Re: Namenode impossible to leave safemode

Super Guru

@OmarYa,

 

The error you are seeing indicates that the client you are running cannot connect to the specified host/port:

safemode: Call From namenode/10.0.0.4 to namenode:8020 failed on connection exception: 
java.net.ConnectException: Connection refused; For more details see:  http://wiki.apache.org/hadoop/ConnectionRefused

 Make sure the namenode host and port 8020 are accessible from your client host.

Also, while it may not be related, it appears hadoop-env.sh has a syntax error in it.  Depending on what happens on that hadoop-env.sh, it could be possible that something going wrong there is leading to the client not attempting to connect to the correct host / port.

 

I'd focus, though, on making sure the connection is going to the right host:port and that the host:port are accessible.
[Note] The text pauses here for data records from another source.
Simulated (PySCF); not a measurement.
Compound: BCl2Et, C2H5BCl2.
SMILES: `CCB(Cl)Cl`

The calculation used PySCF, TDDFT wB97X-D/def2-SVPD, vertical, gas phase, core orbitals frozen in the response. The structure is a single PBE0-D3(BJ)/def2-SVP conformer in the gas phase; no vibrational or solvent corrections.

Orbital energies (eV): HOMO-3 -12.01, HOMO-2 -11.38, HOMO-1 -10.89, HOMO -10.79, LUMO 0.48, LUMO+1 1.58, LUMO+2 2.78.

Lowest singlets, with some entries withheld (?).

Re: Namenode impossible to leave safemode

Mentor

@OmarYa 

Can you describe your cluster whether its single-node /HA /OS

Assuming your cluster is single node and  NOT HA please execute the below command as user root to start the namenode manually.

# su -l hdfs -c "/usr/hdp/current/hadoop-hdfs-namenode/../hadoop/sbin/hadoop-daemon.sh start namenode"


And share the output from the above command and the screenshot of your Ambari -->HDFS UI ?